Knowledge Base

Warm the cache to improve performance from cold start

Note: For 3.5.x forward the details below are no longer applicable as Neo4j will keep record of what is in the pagecache at all times and upon restart of Neo4j the pagecache will be auto-warmed with the data which was previously in the pagecache. In 3.5.x forward the logs\debug.log will report similar to

2020-12-14 21:00:08.486+0000 INFO [o.n.k.i.p.PageCacheWarmer] Page cache warmup started.
2020-12-14 21:00:08.659+0000 INFO [o.n.k.i.p.PageCacheWarmer] Page cache warmup completed. 441 pages loaded. Duration: 173ms.

Note: For Neo4j 2.3+ there is no object cache anymore, so this warms up the page-cache which maps the Neo4j store files into memory.

You may find that some queries run much faster the second time they run. This is because on cold boot, a server node has nothing cached yet, and needs to go to disk for all records. Once some/all of the records are cached, you will see greatly improved performance.

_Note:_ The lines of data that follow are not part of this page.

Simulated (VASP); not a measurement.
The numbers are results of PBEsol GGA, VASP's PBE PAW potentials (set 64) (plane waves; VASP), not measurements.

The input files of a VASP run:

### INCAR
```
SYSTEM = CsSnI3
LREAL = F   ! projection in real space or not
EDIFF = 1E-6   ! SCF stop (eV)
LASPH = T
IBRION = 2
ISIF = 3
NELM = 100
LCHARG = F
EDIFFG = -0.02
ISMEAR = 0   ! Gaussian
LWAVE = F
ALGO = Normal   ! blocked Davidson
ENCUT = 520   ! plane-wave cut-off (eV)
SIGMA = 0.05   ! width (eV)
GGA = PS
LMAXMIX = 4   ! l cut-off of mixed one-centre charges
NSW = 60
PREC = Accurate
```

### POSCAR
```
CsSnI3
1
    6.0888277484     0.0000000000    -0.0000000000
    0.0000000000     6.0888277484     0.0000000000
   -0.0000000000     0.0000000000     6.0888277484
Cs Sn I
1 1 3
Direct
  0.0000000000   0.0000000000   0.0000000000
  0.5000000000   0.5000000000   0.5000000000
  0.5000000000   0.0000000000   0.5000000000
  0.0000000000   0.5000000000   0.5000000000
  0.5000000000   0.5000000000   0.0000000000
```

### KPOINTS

One technique that is widely employed is to "warm the cache". At its most basic level, we run a query that touches each node and relationship in the graph. Assuming the data store can fit into memory, this will cache the entire graph. Otherwise, it will cache as much as it can. Give it a try and see how it helps you!

Cypher (Server,Shell)
MATCH (n)
OPTIONAL MATCH (n)-[r]->()
RETURN count(n.prop) + count(r.prop);

In the above example the reference to count(n.prop) + count(r.prop) is used so as to force the optimizer to search for a node/relationship with a property named 'prop'. Replacing this with count(*) would not be sufficient for it would not load all of the node and relationship properties.

Embedded (Java):
@GET @Path("/warmup")
public String warmUp(@Context GraphDatabaseService db) {
  try ( Transaction tx = db.beginTx()) {
    for ( Node n : GlobalGraphOperations.at(db).getAllNodes()) {
      n.getPropertyKeys();
      for ( Relationship relationship : n.getRelationships()) {
        relationship.getPropertyKeys();
        relationship.getStartNode();
      }
    }
  }
  return "Warmed up and ready to go!";
}

With 3.0 forward and the inclusion of APOC one can now warm up the cache by running the stored procedure

CALL apoc.warmup.run()

This can help in many ways. Aside for pure performance improvement, it can also help alleviate upstream issues resulting from lagging queries. For example if the nodes are busy, and your load balancer/proxy has a very short timeout, it can appear that the cluster is not available initially, if none of the graph is in memory yet. If the cache is warmed, the short timeout shouldn’t be a concern on a cold cluster start.